Morning Thanks

Garrison Keillor once said we'd all be better off if we all started the day by giving thanks for just one thing. I'll try.

Friday, May 14, 2021

Tulip Festival 2021


I can admit it now, but it's likely I would have back then too because I was proud of being haughty about it, proud of my sinful condescension and scorn, my being downright snooty, a snob. I was demonstrably proud of my Dutch heritage, had written about it extensively. In fact, lots of characters in my fiction carried Dutch names. It wasn't as if I was a heretic. But Tulip Festivals?--spare me.

If you live in some adjacent village here, come May you can't help but smirk at an entire town in short pants, silly hats, and downright painful klompen, for pete's sake. Street-scrubbing? Give me a break. And whose ancestors, really, danced in the streets? Dancing got you thumbed out of church. Get a life, Orange City. Just think--mid-May comes along and you could be putting your dock in up at the lakes. Instead, you're slobbering over cotton candy, spending half your fortune on goofy rides for the kids, and watching waves of marching bands toot down Main, a half-note flat. 

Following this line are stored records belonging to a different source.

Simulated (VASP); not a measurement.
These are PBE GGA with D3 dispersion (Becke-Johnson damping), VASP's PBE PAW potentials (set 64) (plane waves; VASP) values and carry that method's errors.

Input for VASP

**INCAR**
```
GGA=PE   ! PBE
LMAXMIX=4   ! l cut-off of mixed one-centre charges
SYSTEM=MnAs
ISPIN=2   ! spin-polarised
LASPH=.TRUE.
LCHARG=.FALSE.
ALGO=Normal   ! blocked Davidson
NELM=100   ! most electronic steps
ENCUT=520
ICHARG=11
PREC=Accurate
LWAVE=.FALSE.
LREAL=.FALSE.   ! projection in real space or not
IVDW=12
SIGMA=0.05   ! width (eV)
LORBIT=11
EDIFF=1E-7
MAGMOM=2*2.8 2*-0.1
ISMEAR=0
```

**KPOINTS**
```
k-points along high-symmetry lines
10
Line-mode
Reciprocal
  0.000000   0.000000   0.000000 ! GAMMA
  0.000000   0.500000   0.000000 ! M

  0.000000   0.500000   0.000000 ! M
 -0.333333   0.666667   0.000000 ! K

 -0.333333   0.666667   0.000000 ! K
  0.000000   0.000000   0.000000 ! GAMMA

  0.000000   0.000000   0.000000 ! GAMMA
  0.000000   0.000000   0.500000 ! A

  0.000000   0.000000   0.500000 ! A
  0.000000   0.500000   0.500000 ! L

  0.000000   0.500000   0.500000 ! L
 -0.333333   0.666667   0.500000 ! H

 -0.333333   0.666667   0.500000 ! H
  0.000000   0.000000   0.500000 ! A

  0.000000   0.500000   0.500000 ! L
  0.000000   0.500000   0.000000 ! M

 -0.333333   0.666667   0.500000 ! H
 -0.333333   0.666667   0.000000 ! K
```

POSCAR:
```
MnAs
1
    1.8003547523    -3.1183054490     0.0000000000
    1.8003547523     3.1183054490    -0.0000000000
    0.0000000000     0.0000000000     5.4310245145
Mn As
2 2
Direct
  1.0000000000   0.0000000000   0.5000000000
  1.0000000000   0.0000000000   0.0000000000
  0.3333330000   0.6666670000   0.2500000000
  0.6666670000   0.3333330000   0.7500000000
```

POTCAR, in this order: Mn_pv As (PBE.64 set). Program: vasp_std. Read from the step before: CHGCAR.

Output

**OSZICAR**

All of it seemed more than a little silly, when the real deal about being Dutch Reformed is the "Reformed" part, the part no OC people talk much about, maybe because, these days especially, it's just about gone.

Don't know that I'd trace my journey as something from the Damascus road--after all, I've not been struck blind or dumb; but since moving to Orange City's suburbs, I've come to appreciate what happens here mid-May. It's a vast and trying community exercise that requires incredible teamwork, buckets of sweat, and even some considerable history study. OC people take it very, very seriously because it's a sprawling enterprise that won't happen without great bands of people working together to pull it off. Silliness? Sure. Funnel cakes? all right, you got me there. But there's also saucijzenbroodjes and poffertjes, itty-bitty pancakes to die for.

My feet and I spent three long hours in the newly refurbished Dutch-American Heritage Museum yesterday, answering all sorts of questions about our collection of Native American artifacts, while, up front, hundreds of people came in and wandered through displays and exhibits featuring all kinds of ethnic stuff that together tell at least something of the story of Dutch-Americans in this far corner of Iowa, of whom I am one. I had to park three blocks away, a considerable distance in small-town U. S. of A., so all I saw of the parade was it dis-assembling. Never got near the rides or the truly sinful cuisine. But the tulips are everywhere, and they're gorgeous this year, perfectly timed, very Dutch; and it goes without saying the town is clean.

I've never donned a Dutch costume, not even a shirt or neckerchief. Not even a hat. It's time to admit that this last vestige of ye olde stubbornness is a vestige of the old man of sin, the Sioux Centerite who sat for years in the seat of the scoffer. 

I'm too old and my feet are too sore for wooden shoes. But at least a neckerchief, maybe a hat? It may be time for the new man of righteousness to edge his way out of the closet.